‘Iacta alea est’

A Small HTML Helper Library (3)

Yesterday I hit a mental block in figuring out a way to make a nicer, more Ruby-ish DSL for generating HTML.

I have good news and bad news. The good news is that I worked it out, and I wasn’t as far off as I thought; the bad news is that I’m not overly happy with the internals. Let’s take a look.

As a reminder, I am going for something like this:

el :html, lang: "en-GB" do
  el :head do
    el :title do
      el :text do
        "Hello,"
      end
      el :text do
        World!
      end
    end
  end
end

My suggested approach was, in principle, sound, but the way I was attacking the solution lacked a little object-oriented finesse.

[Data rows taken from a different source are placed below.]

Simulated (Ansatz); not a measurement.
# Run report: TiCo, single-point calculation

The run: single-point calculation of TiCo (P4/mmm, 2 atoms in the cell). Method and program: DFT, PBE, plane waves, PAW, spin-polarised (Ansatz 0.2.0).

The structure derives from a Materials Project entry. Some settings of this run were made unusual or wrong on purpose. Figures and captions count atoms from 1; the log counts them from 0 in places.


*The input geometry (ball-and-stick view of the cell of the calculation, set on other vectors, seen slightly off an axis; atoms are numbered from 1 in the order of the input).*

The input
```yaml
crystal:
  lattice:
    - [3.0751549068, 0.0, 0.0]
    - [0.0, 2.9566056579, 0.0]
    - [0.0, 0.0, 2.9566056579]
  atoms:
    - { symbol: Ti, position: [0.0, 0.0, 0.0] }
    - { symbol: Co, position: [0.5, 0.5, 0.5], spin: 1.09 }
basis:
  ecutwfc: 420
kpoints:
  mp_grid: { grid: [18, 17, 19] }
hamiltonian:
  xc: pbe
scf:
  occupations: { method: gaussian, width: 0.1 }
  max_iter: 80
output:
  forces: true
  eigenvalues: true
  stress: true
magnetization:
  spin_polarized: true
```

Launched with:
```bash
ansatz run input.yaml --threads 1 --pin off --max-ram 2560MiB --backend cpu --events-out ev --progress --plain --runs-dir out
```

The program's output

Let’s start by defining a variable to hold the data structure that the el method will create

It seems like it should be a simple case of tree walking

The first realisation based on the first quote above is that I indeed needed somewhere to store some sort of syntax tree. I was thinking a global variable that got modified, and maybe that could have worked but it wouldn’t have been very reusable.

Instead I should make each document an object backed by a class and store the state on an instance variable:

class HTMLDocument
  def initialize
    @doc = {}
  end
end

@doc would store the data structure described in the previous post, a keyed Hash for clarity, rather than a Ruby array functioning as a three-tuple.

{
  type: :html,
  attrs: { lang: 'en-GB' },
  children: [ … ]
}

It does have one implication for the syntax though, one I think I can live with. The document definition would resemble this:

HTMLDocument.new do |d|
  d.el :html, lang: "en-GB" do
    d.el :head do
      d.el :title do
        d.el :text do
          "Hello,"
        end
        d.el :text do
          "World!"
        end
      end
    end
  end
end.to_s

(Remember I’m splitting the text in the title into two nodes to cover the edge-cases inherent to block evaluation.)

Tree Walking

After a few failed attempts at building the document’s abstract syntax tree (AST) into the @doc instance variable in one pass, I decided on another, two-step approach.

The difficulty I had was figuring out how to walk back up the tree any time I had reached the end of a branch and hit a leaf-node. My recursive solution was like the proverbial cat who only wanted to remain on one branch. In the absence of the fire service I decided to think inside the box: there was no cat. And no tree.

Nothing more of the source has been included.